By Matt McKinney

A police measure of citywide gunplay showed a slight rise in the number of incidents last year, the first time that's happened in at least five years, according to new analysis from the Minneapolis Police Department.

The finding, released Tuesday in a city report, said police responded to 1,335 incidents involving guns last year. The police took that count by searching their records for all incidents in which a person was shot or shot at, reported a gunshot wound, reported the discharge of a weapon, or otherwise reported that a gun was used.

The rise amounts to a 3.4 percent increase over the previous year, when 1,290 such incidents were reported. That number stood at 1,978 in 2007 and had been steadily dropping until last year.

News of the rise comes one week after President Obama stopped in Minneapolis to praise local efforts to reduce gun violence.

More broadly, serious crime rose in Minneapolis last year for the third consecutive year. The number of people shot remained nearly unchanged from a year ago, with 220 reported in 2012 compared to 221 in 2011.

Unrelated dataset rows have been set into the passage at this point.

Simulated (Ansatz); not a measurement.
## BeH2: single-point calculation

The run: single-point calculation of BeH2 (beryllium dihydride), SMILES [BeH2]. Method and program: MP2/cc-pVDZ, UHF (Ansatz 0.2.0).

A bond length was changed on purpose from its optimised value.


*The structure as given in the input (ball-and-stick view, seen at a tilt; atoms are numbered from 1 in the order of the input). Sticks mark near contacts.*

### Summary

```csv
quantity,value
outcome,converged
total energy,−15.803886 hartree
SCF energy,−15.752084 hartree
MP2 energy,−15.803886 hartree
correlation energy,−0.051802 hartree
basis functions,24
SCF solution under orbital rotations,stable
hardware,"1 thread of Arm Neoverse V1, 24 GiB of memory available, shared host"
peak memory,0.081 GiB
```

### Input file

Those numbers do not equal the number of homicides reported in the city since many of those victims survived. The city saw 391 people shot in 2006, with the number of victims mostly falling since then.

Faced with a rise in serious crime in the past three years, city officials have emphasized that overall crime levels remain at historic lows, with overall violent crime (a subset of serious crime) at its second-lowest level since 1983.